The dense band of the Milky Way passing through Cassiopeia shows that it lies on the plane of our Galaxy. The familiar W-shaped constellation looks out towards the Galaxy's rim.

Part of the myth of Perseus played out across the northern sky, the tragic figure of Cassiopeia was the wife of Cepheus and the mother of Andromeda. Her prominent W-shaped constellation is one of the most immediately recognisable in the entire sky.

Cassiopeia's constellation straddles the Milky Way in the far northern sky, neighbouring the constellations dedicated to her husband King Cepheus, her daughter Andromeda, and Andromeda's rescuer Perseus.

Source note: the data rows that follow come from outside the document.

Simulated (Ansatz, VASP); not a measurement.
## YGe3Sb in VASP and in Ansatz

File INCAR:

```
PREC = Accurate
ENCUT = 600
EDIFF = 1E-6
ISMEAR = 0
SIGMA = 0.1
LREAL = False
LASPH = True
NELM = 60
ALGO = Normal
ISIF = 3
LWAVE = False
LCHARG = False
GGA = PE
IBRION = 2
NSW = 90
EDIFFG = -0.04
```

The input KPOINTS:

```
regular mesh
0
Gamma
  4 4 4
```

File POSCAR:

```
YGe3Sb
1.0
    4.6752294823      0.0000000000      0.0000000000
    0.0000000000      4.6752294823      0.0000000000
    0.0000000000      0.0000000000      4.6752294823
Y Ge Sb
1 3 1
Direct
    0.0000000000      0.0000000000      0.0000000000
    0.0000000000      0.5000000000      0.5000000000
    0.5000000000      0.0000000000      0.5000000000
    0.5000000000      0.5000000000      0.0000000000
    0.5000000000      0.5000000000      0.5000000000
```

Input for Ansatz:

The familiar 'W' of Cassiopeia is made up from five stars, Segin, Ruchbah, Cih, Schedar and Caph. The central star Cih is the brightest of these (at magnitude +2.2), while Caph is the closest of the five to Earth's Solar System at 55 light years. By a curious coincidence, all five of these stars are variables. In particular, Cih can vary by nearly 5% of a magnitude, and is the prototype of a class of irregular variables, 'Gamma Cassiopeiae' variables, that periodically cast off rings of matter.

Also notable among the stars of Cassiopeia is Achird, a fairly bright star roughly half-way between Cih and Schedar. This yellow binary, though not as bright as some of Cassiopeia's other stars, is much closer to Earth, at roughly nineteen light years' distance.

Star Clusters

Cassiopeia includes a number of open clusters, but none of these is visible to the naked eye. Particularly notable are two Messier objects, M52 and, close to Ruchbah in the sky, M103. Another cluster, NGC 457, can be found near the distant star Phi Cassiopeiae. All of these clusters are young (no more than 35 million years old), and their distances range between five and ten thousand light years, in the direction of the Galaxy's rim.


Cassiopeia has been the site of two supernovae in historical times. The first occurred in 1572, and reached a maximum magnitude of roughly -4, making it brighter than Venus in the sky. The second took place nearly a century later, leaving a shattered region that is still detectable today, especially by radio telescopes, and is designated Cassiopeia A. These stellar explosions took place about 10,000 light years away.